NIGERIAN Airspace Management Agency (Nama) officials have given airlines that owe it money 30 days to bring their payments up to date of face the risk of having their operating licences revoked.
Across Nigeria, it is commonplace for domestic airlines to owe Nama for the payment of airport taxes, as many of them struggle to honour their obligations despite a thriving market. Problems like expensive aviation fuel costs, high insurance premiums and heavy maintenance costs, combine to negate the effects of a buoyant Nigerian aviation market, fording the airlines to default on their payments to Nama.
Exasperated with the ballooning debts, Nama has now given the erring airlines an ultimatum, saying they must pay up or face having their operations closed down. Nama spokesman Khalid Emele, said services will be withdrawn to the debtor airlines and airports after the expiration of the notice.
Mr Emele said: “Nama has given a 30-day final demand notice to debtor airlines and private/state-owned airports to settle all outstanding debts owed to the agency. The demand notice which expires on the 28th of February, 2020 expects all debtors to settle their indebtedness or risk sanctions.

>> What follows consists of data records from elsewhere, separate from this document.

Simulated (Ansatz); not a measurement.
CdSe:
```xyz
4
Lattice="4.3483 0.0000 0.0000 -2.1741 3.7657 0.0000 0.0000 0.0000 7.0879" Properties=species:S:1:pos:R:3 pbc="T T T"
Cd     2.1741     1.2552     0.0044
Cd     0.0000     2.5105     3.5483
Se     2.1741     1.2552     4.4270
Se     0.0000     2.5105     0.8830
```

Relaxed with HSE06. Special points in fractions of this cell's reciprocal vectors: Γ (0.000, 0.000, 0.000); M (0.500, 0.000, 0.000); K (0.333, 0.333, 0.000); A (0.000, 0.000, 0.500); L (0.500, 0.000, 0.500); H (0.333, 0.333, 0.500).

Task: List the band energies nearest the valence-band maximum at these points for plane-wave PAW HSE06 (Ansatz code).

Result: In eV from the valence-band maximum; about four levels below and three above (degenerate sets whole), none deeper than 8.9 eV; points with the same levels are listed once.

“It will be recalled that the affected debtors had earlier been communicated with details of their respective indebtedness to Nama but have made no tangible effort to pay. Nama hereby notifies debtor private/state-owned airport operators and airlines that effective 28th February 2020, our services will no longer be available for the operation of their airports or airlines as the agency can no longer keep its personnel working at airports without payment.”
He added that all the affected debtors, where in doubt have been advised to liaise with Nama’s commercial department for reconciliation and/ or clarification within the stipulated grace period. It is not year which airlines are under threat and which flights could be cancelled as a result.